Prominent Analysts Divided Over Bitcoin Bottom: Let’s Look At The Two Sides

I’m sure you’ve heard the popular adage: “great minds think alike.” While this seems true in scientific contexts, in the case of finance, even cryptocurrencies, this is far from the case. Some of the greatest minds in Bitcoin (BTC) analysis recently convened in a Skype room to discuss if the bottom is truly in.

Over eight attended the six-hour call, which was live-streamed to Tone Vays’ Youtube channel, and there were two clear narratives: on-chain fundamentals show that Bitcoin found a bottom at $3,150, and historical technicals show that BTC will establish lower lows in this cycle. Let’s take a closer look at their theories.

The Fundamental Bitcoin Bulls

First, the bulls, who primarily based their conjecture off data from the Bitcoin Blockchain, rather than technicals on a chart. This side consisted of Adaptive Capital’s Murad Mahmudov (75% sure bottom is in) and David Puell (80%), independent researcher Willy Woo (95%), and Tuur Demeester (80%), who recently a report claiming that BTC is looking amazing fundamentally.

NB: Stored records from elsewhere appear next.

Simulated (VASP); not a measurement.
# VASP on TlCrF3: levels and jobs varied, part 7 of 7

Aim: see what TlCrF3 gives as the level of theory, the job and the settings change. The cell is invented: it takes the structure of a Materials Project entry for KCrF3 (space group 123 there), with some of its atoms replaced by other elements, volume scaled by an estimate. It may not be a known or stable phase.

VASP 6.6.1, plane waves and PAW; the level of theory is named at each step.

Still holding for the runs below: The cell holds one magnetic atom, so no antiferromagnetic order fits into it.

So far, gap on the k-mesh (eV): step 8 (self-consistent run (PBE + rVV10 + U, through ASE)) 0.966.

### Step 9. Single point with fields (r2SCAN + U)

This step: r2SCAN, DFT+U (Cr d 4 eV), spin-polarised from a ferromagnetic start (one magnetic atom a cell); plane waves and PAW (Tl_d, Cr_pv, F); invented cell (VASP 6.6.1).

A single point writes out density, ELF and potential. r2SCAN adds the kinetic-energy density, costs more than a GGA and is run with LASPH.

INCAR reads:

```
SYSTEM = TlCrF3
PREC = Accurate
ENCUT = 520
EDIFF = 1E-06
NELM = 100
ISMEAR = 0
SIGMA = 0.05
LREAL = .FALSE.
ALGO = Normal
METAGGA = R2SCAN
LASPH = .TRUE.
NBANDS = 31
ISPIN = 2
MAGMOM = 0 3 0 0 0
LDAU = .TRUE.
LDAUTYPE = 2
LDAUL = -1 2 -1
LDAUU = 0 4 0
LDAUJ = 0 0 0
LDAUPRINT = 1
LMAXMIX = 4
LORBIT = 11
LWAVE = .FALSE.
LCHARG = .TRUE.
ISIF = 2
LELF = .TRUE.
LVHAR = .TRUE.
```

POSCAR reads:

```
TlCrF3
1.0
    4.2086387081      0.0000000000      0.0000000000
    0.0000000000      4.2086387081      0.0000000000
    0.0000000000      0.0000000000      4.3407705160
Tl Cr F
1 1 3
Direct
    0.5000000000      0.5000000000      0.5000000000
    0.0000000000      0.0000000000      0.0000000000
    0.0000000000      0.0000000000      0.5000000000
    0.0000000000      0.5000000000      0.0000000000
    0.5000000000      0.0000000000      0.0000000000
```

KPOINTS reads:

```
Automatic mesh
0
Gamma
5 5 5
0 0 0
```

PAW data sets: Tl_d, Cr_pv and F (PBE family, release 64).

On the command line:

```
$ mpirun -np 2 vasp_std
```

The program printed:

Related Reading: Whales Are Scooping Up Bitcoin As Crypto Seemingly Bottoms, Report Shows

As explained in a recent tweetstorm, blockchain models, which included fees, Network Value to Transactions (NVT), among other factors, are leaning bullish across the board.

Balanced Price from Adaptive Capital’s Puell, for instance, resembled the signal’s action as the 2015 – 2016 bear market came to a close. NVT Signal’s recent action resembles that seen in early-2015, which came after BTC established a long-term floor.

Woo’s very own Cumulative Value Days Destroyed indicator, which has historically caught bottoms to near a tee, showed that Bitcoin recently broke out of an upper accumulation band following a strong, convincing bounce off the lower band. And three key iterations of NVT have begun to converge, looking much like they did at 2015’s bottom.

Demeester’s assertions were slightly different. He did acknowledge the importance of the aforementioned factors, but instead looked to the fact that the Bitcoin Unrealized Profit/Loss (BUPL) indicator has entered a stage of “hope,” whales are accumulating, and market volatility is low to come to the conclusion that BTC is likely ready to soon enter a bullish state.

The Technical Bitcoin Bears

Second, but equally as important, the bears. This subset of traders claimed that per longer-term technical trends, price action seen in historical bubbles, Tyler Jenks/Lucid Investments’ Hyperwave Theory, and some industry developments, BTC could easily fall further than $3,000. This side consisted of former institutional investor Tone Vays (40% sure bottom is in), Venzen Khaosan (39%), Tyler Jenks (20%), and Leah Wald.

The group’s primary point was that if Jenks’ proprietary Hyperwave form of analysis continues to play out, Bitcoin’s drawdown to $3,150 was only part of the leg down, not it in its entirety.

For those who missed the memo, a Hyperwave is a parabolic trend and a massive drawdown pattern that asset classes/markets with the potential to catalyze large macroeconomic shifts tend to experience at one point or another. Jenks has applied Hyperwave to the Dotcom boom and bust, the growth of Japan’s economy in the 70s and 80s, and, of course, cryptocurrencies.

If Bitcoin finishes its ongoing Hyperwave, which predicted the rally to $20,000 and subsequent drawdown, BTC could fall to as low as the $1,000s. In fact, Lead Wald, a subscriber/student of Jenks’ theories, and Jenks himself recently bet analyst Filb Filb that Bitcoin will hit $1,500 before $6,500.

Venzen agreed but used his own analysis to back his claim that a move to $1,500 isn’t off the table. He claimed that industry fundamentals, like Bakkt or Fidelity running to set up a crypto shop, won’t drive prices, adding that what he calls a “Pi Cycle” predicts BTC will capitulate to $1,000 to $1,500 before rallying into the 2020 halving.

Only time will tell which faction will be right in their analysis.